Data analysis has permeated into almost all fields, including sports games. It has been for a long time to use data to analyze basketball games.
Wen Wang (2014) mentioned that NBA was also the beneficiary of Age of Big Data and made plenty of money. Recently, CNN reports a person behind the scene of NBA―Kirk Goldsberry, a visiting scholar of Harvard University who is crazy about data. His heat map recording 700 thousand shots caught the attention of Sports VU, the data corporation company of NBA once it was noticed in Sloan Sports Analysis Conference at MIT. Now he is an employee in this company and has finished many refreshing data analysis cases of NBA players .
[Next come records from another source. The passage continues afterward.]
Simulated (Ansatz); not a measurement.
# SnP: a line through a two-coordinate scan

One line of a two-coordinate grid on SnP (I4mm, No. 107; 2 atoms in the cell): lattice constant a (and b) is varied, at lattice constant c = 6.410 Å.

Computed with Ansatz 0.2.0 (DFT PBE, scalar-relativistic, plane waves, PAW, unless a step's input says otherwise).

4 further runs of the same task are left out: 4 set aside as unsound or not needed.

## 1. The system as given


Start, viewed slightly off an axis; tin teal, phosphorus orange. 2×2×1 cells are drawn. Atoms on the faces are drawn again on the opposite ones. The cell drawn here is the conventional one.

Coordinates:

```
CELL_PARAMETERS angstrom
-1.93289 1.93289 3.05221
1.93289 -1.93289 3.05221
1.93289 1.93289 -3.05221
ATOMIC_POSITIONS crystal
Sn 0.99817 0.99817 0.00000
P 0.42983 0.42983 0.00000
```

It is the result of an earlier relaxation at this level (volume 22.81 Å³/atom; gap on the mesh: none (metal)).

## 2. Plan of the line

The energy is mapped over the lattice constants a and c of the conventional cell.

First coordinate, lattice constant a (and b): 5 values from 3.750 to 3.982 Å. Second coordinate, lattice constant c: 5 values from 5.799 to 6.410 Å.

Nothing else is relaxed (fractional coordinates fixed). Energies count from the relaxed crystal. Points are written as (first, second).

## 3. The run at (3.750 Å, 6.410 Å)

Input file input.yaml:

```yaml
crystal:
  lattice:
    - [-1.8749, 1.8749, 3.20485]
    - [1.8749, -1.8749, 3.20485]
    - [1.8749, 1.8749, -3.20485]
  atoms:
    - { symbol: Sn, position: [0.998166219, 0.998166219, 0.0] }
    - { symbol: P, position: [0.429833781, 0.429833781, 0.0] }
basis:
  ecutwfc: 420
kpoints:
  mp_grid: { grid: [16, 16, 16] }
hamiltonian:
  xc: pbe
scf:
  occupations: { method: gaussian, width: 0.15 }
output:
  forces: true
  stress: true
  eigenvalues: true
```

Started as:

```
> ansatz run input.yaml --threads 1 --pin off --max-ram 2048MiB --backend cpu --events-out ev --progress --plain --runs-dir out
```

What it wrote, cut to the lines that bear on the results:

Yuanyuan Gai (2014) concludes even more cases in his article . One of them is the term called PER (Player Efficiency Rating) which was created by John Hollinger. PER can evaluate the performance of each player per minute. It can be used to compare the performances of two players, no matter how much time they play. The influence of Hollinger’s data analysis has continuously increased and the PER is also used in other sports. The second case is about Dean Oliver who was once the data analysis consultant of Seattle Supersonics and Denver Nuggets. He proposed a standard to evaluate the player which was the famous “four elements of a player”, including effective field goal percentage, turnover ratio, rebound and free throw. The third case is about Jeff Sagarin and Wayne Winston, who both graduated from MIT. They worked together and developed an evaluating system called WINVAL in order to assess the influence of the players’ behavior on the court. They can choose the best starting line-ups according to all the data.
The general manager of Houston Rocket, Morley, graduated from Northwest University and majored in computer science. He had done data analysis of the university players before he joined Celtics. He made a series of decisions about draft, transaction and salary cap using the data measuring system which is created by himself.
In this paper, we analyze the field data of NBA star players. We choose 25 of them and download the data from the NBA official website. The data is statistically analyzed from all aspects: the position of the player, the location on the court, the time order of two points and three points and the combination of these elements.
2. Data Collection
Our data comes from NBAstat , we choose 25 players in total, consisted of five first-tier players in each position. Their names are shown in Table 1. All the data come from season 2014-2015.
3. Data Statistics and Analysis
We do data analysis by a free-data base software called MySQL . The results of data analysis are shown below.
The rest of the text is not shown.